Uganda has finally announced the country’s first open competitive licensing round for petroleum exploration in six blocks covering almost 3000 sq km along the country’s western frontier.
Speaking to journalists at the energy ministry’s headquarters in Kampala on Feb. 24, Eng. Irene Muloni, the Minister of Energy and Mineral Development said this is an important milestone for Uganda as it lifts the moratorium on licensing of areas for petroleum rights in the country that has been in place since 2008.
Uganda so far has an estimated 6.5 billion barrels of ‘in place petroleum resources’ from exploration work in less than 40% of the Albertine Graben which lies along its western frontier.

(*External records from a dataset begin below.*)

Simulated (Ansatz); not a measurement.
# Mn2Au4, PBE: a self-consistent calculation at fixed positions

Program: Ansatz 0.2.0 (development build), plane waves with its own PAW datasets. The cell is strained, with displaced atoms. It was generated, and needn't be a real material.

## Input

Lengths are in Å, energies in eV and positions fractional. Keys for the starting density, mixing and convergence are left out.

The six blocks up for licensing include; Ngassa (410 sq km) in Hoima District, Taitai and Karuka (565 sq km) in Buliisa District, Ngaji (895 sq km) in Rukungiri and Kanungu Districts and Mvule (344 sq km) in Moyo and Yumbe in the North-western part of the country. Two other blocks, Turaco (425 sq km) and Kanywantaba (344 sq km) are found in Ntoroko District.
Muloni said these blocks already have both seismic and well data which were acquired by oil companies previously licensed in these areas.
The energy minister stressed that stratigraphic licensing [vertical licensing] will be applied to some blocks, meaning that one prospecting company interested in exploring for oil and another interested in gas could be assigned the same block.
The government has undertaken resource and risk assessment of the areas proposed for licensing, developed a data room and is making available data packages to prospective investors in preparation for this licensing round.
Muloni said the licensing round will be guided by the 2008 National Oil and Gas Policy for Uganda and the Petroleum (Exploration, Development and Production) Act 2013.
The announcement follows approval of Cabinet and submission of a report on the licensing round to Parliament at the beginning of this year.
In 2007, the government imposed a moratorium on new licensing of more prospecting companies to enable the country have in place the required legal, regulatory and institutional framework to ensure an open, efficient and competitive licensing process.
The moratorium was issued in order to address emerging issues in the petroleum sub-sector, such as the reduced petroleum exploration risk in Uganda, the need to put in place adequate health, safety and environment regulations and to update the national content requirements, among others.
According to a statement from the energy ministry, the main objectives of implementing the new license round are; to attract additional investment in the country’s oil and gas sector; expand the country’s resource base which is currently estimated at 6.5 billion barrels of oil in place(1.4 billion barrels are recoverable) and 500 billion cubic feet of gas.
This, the statement further notes, is expected to increase the revenue base; enhance the country’s sustainability of oil and gas production; and respond to the significant number of investors who have expressed interest in investing in the country’s oil and gas industry over the period since the moratorium on licensing was put in place.”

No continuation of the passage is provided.